The latest from the PostHog community

5 ways to improve your product analytics data

Sep 13, 2023

Posted by
  • Anna Debenham
    Anna Debenham

This is a guest post by Anna Debenham. Anna is a former developer and director of product at cybersecurity company Snyk. She is currently an operating partner at boldstart, a VC firm supporting developer-first, infra, and SaaS startups.

Any data scientist will tell you the worst part of their job is dealing with messy and unstructured analytics data. Usually, this is caused by software engineers capturing analytics without knowing how the data will be used by someone else. The result is unreliable data that teams don't trust.

In this post, I'll cover the best practices for how to build a solid analytics foundation you can trust (and your data scientist won't hate).

1. Implement a naming convention

As your product grows, the amount of analytics data grows with it. Without naming conventions, your data quickly becomes difficult to work with.

For example, let's say you're capturing signup metrics. Your team might capture events differently and with multiple names:

  • Web developer: Captures Create Account when a user clicks a button to begin signing up.
  • iOS developer: Captures the same event but names it user_sign_up.
  • Android developer: Calls it create account but only captures it when they have finished signing up.

Now, you must remember all these differences when looking at your data! Annoying! Using a naming convention prevents these problems.

Suggested naming guide

  • Only use lowercase letters.

  • Use present-tense verbs, e.g., "submit" and "create" instead of "submitted" and "created".

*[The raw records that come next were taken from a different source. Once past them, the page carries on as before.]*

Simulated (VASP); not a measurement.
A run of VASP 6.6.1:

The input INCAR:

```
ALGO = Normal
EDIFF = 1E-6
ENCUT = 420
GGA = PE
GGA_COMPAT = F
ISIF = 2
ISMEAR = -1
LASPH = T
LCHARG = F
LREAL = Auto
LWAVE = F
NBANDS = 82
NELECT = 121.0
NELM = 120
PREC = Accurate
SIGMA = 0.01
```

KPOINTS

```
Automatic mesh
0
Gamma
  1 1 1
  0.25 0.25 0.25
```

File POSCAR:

  • Use snake case, i.e., signup_button_click

  • Create a dedicated list of allowed verbs, and don't deviate from it. Here's a list of the most common ones you're likely to use:

    - click
    - submit
    - create
    - view
    - add
    - invite
    - update
    - delete
    - remove
    - start
    - end
    - cancel
    - fail
    - generate
    - send
  • For event names, use the category:object_action framework:

    • category describes the context the event took place in – e.g., account_settings or signup_flow

    • object is a noun that refers to the component or location the event took place in, like forget_password_button or pricing_page.

    • action is a verb that describes what happened, like click, submit, or create

    • Putting all of these together, you get account_settings:forget_password_button_click or signup_flow:pricing_page_view – The order is important as it makes it easier to find a specific event within a long list.

  • For property names:

    • Use the object_adjective pattern. For instance: user_id, item_price, or member_count.

    • Use is/has prefixes for boolean properties. For example: is_subscribed, has_seen_upsell.

    • If the property's value is a date or timestamp, include _date or _timestamp at the end. For example, user_creation_date, last_login_timestamp.

2. Filter out internal users

A common mistake I see is developers inadvertently inflating their own metrics by not filtering out their own usage. This leads to massive bias in their data – especially in startups that have few users!

For this reason, it's important to filter out events sent by your own team. There are a few ways to do this:

  • Filter out events from users with internal emails.
  • Add a property on your events is_employee or is_test_user and filter events where these are true.
  • Exclude internal IPs from your analytics tracking.
  • Filter events by domain host e.g., exclude localhost:3000, staging.yourapp.com.
  • Turn off tracking in development using a localhost, dev, or config check.

Tip: Rather than add these filters to each new insight you create, set it as your default filter.

For a detailed guide on how to do this in PostHog, see the tutorial on how to filter out internal users in PostHog.

3. Prefer backend to frontend tracking

Backend analytics are more reliable than frontend analytics. There are 3 reasons for this:

  1. Many users have tracking disabled or blocked on their browsers (especially tech-savvy users), which prevents events from being sent.
  2. Frontend analytics often rely on JavaScript execution, which can be interrupted by various factors – such as network issues, CORS, browser settings, and more.
  3. You have complete control of your backend implementation and execution.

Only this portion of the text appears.